Martin proposes that we get rid of what we don’t need and be generous with it, encouraging us to really think about what it is that we truly cannot do without. I also think there is value in thinking about what leads us to consume as we do, because that self awareness can help us to challenge our habits.

When we broke into groups for discussion on Sunday night, a few of us expressed some concern about what all of this meant for those things which bring great pleasure but are not strictly necessary. I think we have emotional and spiritual and social needs as well as physical needs, and so there can be a place for beauty and creativity within this kind of poverty.

 

Chastity

Ignatius had little to say on this one, as he believed that it was most perfectly practiced as an imitation of the angels, and that was all there was to it. Martin affirms the value of celibacy for those who are called to it, saying that it brings freedom to devote oneself to others in a way that is impossible if there is a primary commitment to a family, and serves a reminder that romantic and familial love are not only loves which give meaning and fullness to life, but takes a more generous view on chastity.

We often think of celibacy and chastity as being interchangeable, but whereas celibacy has always referred specifically to abstaining from romantic or sexual relationships, chastity originally had the sense of being in a state of moral purity. To conflate the two is to assume that only abstinence is pure, but that’s not how Martin understands it.

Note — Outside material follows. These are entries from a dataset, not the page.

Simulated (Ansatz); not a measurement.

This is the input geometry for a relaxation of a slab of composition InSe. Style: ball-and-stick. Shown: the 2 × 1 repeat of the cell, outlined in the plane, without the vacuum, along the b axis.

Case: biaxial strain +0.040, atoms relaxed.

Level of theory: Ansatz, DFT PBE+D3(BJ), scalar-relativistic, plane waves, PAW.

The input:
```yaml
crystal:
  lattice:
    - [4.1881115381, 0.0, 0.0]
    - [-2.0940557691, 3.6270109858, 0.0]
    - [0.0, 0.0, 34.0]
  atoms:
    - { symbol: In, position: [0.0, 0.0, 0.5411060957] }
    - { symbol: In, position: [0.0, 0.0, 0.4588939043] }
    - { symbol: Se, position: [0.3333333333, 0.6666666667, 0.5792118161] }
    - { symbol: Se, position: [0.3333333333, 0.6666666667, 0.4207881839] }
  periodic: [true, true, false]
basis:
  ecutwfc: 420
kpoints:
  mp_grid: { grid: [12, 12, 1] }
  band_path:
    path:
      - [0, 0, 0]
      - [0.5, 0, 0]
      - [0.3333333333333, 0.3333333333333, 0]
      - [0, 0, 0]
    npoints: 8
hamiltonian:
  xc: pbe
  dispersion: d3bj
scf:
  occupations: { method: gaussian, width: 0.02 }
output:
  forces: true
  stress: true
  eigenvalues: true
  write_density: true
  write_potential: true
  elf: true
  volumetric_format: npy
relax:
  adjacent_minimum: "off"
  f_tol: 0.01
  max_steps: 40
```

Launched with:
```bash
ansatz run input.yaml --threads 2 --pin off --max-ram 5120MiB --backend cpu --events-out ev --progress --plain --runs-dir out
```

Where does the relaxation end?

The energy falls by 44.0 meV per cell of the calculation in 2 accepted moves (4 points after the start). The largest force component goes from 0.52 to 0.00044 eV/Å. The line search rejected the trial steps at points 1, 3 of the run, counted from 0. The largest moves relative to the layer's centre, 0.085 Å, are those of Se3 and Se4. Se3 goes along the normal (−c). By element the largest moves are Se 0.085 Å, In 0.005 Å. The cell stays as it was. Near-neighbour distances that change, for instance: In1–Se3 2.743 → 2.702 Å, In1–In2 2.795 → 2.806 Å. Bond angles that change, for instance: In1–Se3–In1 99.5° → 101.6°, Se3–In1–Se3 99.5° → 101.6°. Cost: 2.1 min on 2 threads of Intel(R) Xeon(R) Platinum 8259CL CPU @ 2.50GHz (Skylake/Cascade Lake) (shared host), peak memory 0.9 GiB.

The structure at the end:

Martin talks about chastity as “proper and loving use of our sexuality”, which for him means refraining from sex, but for someone else may mean a full and exciting sex life with someone they love deeply. He also talks about it as the call to “love as many people as deeply as possible”, and that is certainly for all of us to hear. 

A couple of blogposts ago I shared the spoken word piece performed at Kate Wharton’s BeLoved ceremony, at which she made vows of singleness. I particularly like the following lines, which speak of an openness to the other, a passionate chastity I think we can all aspire to, single or married or other.

He instills in us a bigger heart, a wider stretch for welcome arms, 
And in him we are home and make home, finding peace where we are, 
Yet we call in one more to find hope in the dark, 
Giving away the gift of belonging, 
Knowing family is an open invite to the upside-down kingdom 
And we won’t quit, we won’t build walls, we won’t close down or grip tight, 
We pray keep this heart soft and strong, help me shine out your light 
So like neon signs in clouded skies the call of God will shine “You are beloved, be loved.” 
This discussion really seemed to strike a chord on Sunday night, with a real enthusiasm for affirming the love and joy that may be found outside of the married-with-kids model that society and the church have traditionally been so keen to press people into. This may be something we come back to…

Obedience

This is where things really start to get tricky between me and Ignatius, as he believed in maintaing a strict hierarchy within the order, but that is the antithesis of the Baptist ecclesiology I so fiercely believe in. I think we are called to practice mutual obedience, inviting and submitting to one another. It is hard but keeps us humble and considerate.

So much for obedience in the church, but of course there other areas of life where we are required to be obedient without that same mutuality. Martin calls us to accept such authority with grace, but that does not rule out challenge, as proved by Daniel Berrigan, the Jesuit priest whose opposition to the Vietnam War landed him on the FBI’s most wanted list. Perhaps we must discern whether acceptance or challenge is the better witness in each case.

Martin also talks about obedience to God as a surrendering to him, even when we are suffering. When some of us gathered to pray in a difficult time a couple of weeks ago, I kept thinking of the passage in John where Jesus asks his disciples if they want to leave him, and Peter answers “To whom would we go? You have the words of eternal life”. Even if we go to God with questions and rage and confusion, it is to God that we must go. There is something uncomfortable about calling that obedience, but there is certainly a sense of God being the one we always return to.

Obedience to God also means a willingness to adventure, although that does not mean giving up our entire freedom. When Thomas Oord was with us he talked about choosing from among the best options available to us, emphasising that God does not give us a single right path. Again, obedience doesn’t feel like the right word, but there is a leaning into God for wisdom.

The Methodist Covenant Prayer says Put me to what you will, rank me with whom you will; put me to doing, put me to suffering; let me be employed for you, or laid aside for you, exalted for you, or brought low for you; let me be full, let me be empty, let me have all things, let me have nothing: I freely and wholeheartedly yield all things to your pleasure and disposal”. It is a radical declaration of obedience, but I think there is someting liberating in that willingness to accept whatever comes our way.

 

So there is a very brief introduction to the disciplines of poverty and chastity and obedience. I offer these thoughts to you, and encourage you to think about where the blessings might be for you, and how you might incorporate them into your own lives.